On 9 December 2019, the judgment of Senior District Judge Arbuthnot was handed down in the case of Russian Federation v Egorova & Ors. The case concerned warrants issued by the Russian Federation in respect of four requested persons for various unrelated offences. All four requested persons were discharged. 

This judgment is the latest in a series of cases heard before the Magistrates' Court and the High Court concerning Russian prison conditions, and in particular the adequacy of monitoring mechanisms.

Legal Framework

The only bar to extradition raised in respect of all four requested persons was s.87 of the Extradition Act 2003, namely that extradition would not be compatible with their human rights as protected under the ECHR.

Section 87 of the Extradition Act states that:

(1) If the judge is required to proceed under this section ... he must decide whether the person’s extradition would be compatible with the Convention rights within the meaning of the Human Rights Act 1998 (c. 42).

(2) If the judge decides the question in subsection (1) in the negative he must order the person’s discharge.

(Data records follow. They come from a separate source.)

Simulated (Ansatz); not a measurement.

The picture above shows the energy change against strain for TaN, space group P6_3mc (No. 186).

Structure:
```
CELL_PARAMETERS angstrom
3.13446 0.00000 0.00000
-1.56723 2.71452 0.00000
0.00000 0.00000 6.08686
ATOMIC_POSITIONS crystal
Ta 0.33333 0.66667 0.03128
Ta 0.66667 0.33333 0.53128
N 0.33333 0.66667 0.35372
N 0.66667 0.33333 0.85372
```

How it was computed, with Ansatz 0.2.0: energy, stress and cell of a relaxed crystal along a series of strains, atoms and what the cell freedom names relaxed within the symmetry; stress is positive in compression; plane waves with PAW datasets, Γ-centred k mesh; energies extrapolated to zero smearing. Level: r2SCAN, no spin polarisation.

Specifically, it was argued that the prison conditions in Russia are so poor as to amount to a violation of the requested persons' right to be protected from torture and inhumane or degrading treatment under Article 3 of the ECHR. The relevant test is whether there are substantial grounds for believing that the requested persons would face a real risk of being subjected to treatment contrary to Article 3. The burden of proof lies with the defence, who must satisfy the court that the risk is more than fanciful.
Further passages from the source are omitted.